Nonprofit Employees Need Training Too

Often overlooked in nonprofit expense budgets are funds to pay for training and
educational opportunities for the staff. Nonprofit employees tend to forgo a lot of “tradtional” perks and benefits experienced by individuals who work in the corporate sector. Many willingly trade these benefits for the flexibility and challenges that come with nonprofit work. However, the opportunity to keep up on professional standards, learn new skills and receive training in various areas is not only important for nonprofit staffers, but also provides a well-needed infusion of expertise and keeps service delivery appropriate.

Not all training opportunities need to be expensive. Nonprofit employees may benefit from local conferences and workshops, trainings provided by community colleges, business workshops and other local resources. Check with your chamberof commerce, as well as local schools and nearby colleges to see what sort of training and education opportunity may be available right in your own community. Professional organizations and associations also sponsor workshops and conferences that may be appropriate for certain staff.
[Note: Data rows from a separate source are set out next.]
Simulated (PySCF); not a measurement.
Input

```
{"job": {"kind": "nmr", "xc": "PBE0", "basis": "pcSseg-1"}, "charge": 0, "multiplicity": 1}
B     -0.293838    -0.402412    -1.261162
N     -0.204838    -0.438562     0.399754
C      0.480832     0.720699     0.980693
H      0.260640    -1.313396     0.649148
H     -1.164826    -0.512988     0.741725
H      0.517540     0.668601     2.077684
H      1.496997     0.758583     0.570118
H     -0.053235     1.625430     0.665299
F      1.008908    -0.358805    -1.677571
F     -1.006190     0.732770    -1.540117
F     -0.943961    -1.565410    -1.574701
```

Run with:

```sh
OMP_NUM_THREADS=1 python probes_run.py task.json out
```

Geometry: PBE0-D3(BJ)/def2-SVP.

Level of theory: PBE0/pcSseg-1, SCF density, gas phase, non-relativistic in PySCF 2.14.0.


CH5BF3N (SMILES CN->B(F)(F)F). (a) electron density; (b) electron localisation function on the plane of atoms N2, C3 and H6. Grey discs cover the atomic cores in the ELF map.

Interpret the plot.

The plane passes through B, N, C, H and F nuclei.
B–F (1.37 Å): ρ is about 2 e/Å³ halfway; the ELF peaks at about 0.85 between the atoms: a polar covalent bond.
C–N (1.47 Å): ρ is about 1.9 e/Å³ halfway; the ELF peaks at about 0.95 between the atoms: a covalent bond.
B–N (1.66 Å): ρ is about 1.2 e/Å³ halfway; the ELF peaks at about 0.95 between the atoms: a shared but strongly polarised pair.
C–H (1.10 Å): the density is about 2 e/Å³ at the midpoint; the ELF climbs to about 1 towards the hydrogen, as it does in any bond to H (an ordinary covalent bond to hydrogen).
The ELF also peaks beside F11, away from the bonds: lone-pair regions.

Many classes and training sessions offer scholarships to participants who qualify. When you are looking into a particular opportunity, don’t hesitate to ask if there is any discount or scholarships available to employees of nonprofit organizations. There may also be a multi-participant discount on registration or a way two or more employees can share materials for a reduced rate.

Staff training is also a very “fundable” project for donors, corporate sponsors and grant makers. It may be worth the agency’s time to look for possible grants or corporate sponsorship funds that could be solicited to pay for employees to attend a conference or workshop, or to create an ongoing training fund. Another idea is to write in training expenses to another grant project, providing for staff to improve skills and education in order to better implement a particular program or project.

Some nonprofits have developed their own conferences or workshops in order to
generate income and attract specialists and other participants for training and
educational purposes. Puting on your own event is a great way to bring experts and colleagues together to focus on specific topics and professional development.

There are several creative ways to find training and professional growth
opportunities for nonprofit employees. An organizational culture that supports
training and development will not only encourage professional and up-to-date service delivery for programs and clients, but also benefit from happier, more satisfied staff.